The first contestant on yesterday's Popmaster on the Ken Bruce show. On the what year were these 3 songs.... the last song was Cliff Richard's Millennium Prayer, he guessed 1985!!
philvantwo wrote:The first contestant on yesterday's Popmaster on the Ken Bruce show. On the what year were these 3 songs.... the last song was Cliff Richard's Millennium Prayer, he guessed 1985!!
Years ago l heard the quiz question, 'Captain James Cook made three expeditions around the world - on which one was he killed?' The respondent's answer 'The second'.
philvantwo wrote:The first contestant on yesterday's Popmaster on the Ken Bruce show. On the what year were these 3 songs.... the last song was Cliff Richard's Millennium Prayer, he guessed 1985!!

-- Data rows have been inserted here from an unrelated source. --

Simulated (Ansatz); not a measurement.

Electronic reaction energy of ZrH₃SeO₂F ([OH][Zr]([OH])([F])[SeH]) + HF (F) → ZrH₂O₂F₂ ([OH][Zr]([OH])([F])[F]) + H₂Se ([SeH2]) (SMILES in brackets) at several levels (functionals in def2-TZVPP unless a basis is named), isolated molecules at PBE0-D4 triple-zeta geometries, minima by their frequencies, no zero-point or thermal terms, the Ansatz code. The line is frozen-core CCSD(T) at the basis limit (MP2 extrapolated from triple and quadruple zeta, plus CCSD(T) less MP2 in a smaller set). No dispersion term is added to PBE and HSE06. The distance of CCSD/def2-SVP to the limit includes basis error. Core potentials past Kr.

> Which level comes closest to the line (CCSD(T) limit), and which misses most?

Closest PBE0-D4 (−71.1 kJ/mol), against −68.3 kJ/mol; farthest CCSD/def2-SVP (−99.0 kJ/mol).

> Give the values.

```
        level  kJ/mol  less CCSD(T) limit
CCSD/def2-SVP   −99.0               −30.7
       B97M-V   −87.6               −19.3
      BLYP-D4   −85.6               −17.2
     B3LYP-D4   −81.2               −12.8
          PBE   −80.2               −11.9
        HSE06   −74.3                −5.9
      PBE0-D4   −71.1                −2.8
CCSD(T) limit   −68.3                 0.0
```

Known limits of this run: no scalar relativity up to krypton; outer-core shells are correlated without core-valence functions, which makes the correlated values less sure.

The latest in the Trump Saga is the Kraken Conspiracy
The Kraken is a gigantic sea monster from Scandinavian folklore that rises up from the ocean to devour its enemies.
It's also become an internet meme representing a sprawling, unsubstantiated set of claims that purport to outline the case for widespread fraud in the US presidential election.
Pro-Trump groups including QAnon conspiracy theorists have amplified the idea under the hashtag #ReleaseTheKraken, and it's being widely shared by those supporting the legal campaign to challenge the election results.
Just been to page 5 in the latest addition of the Cycling UK rag and it appears the the newly appointed CEO takes her bike to a shop to fix punctures. Got to be one for private eye.
Just remember, when you’re over the hill, you begin to pick up speed.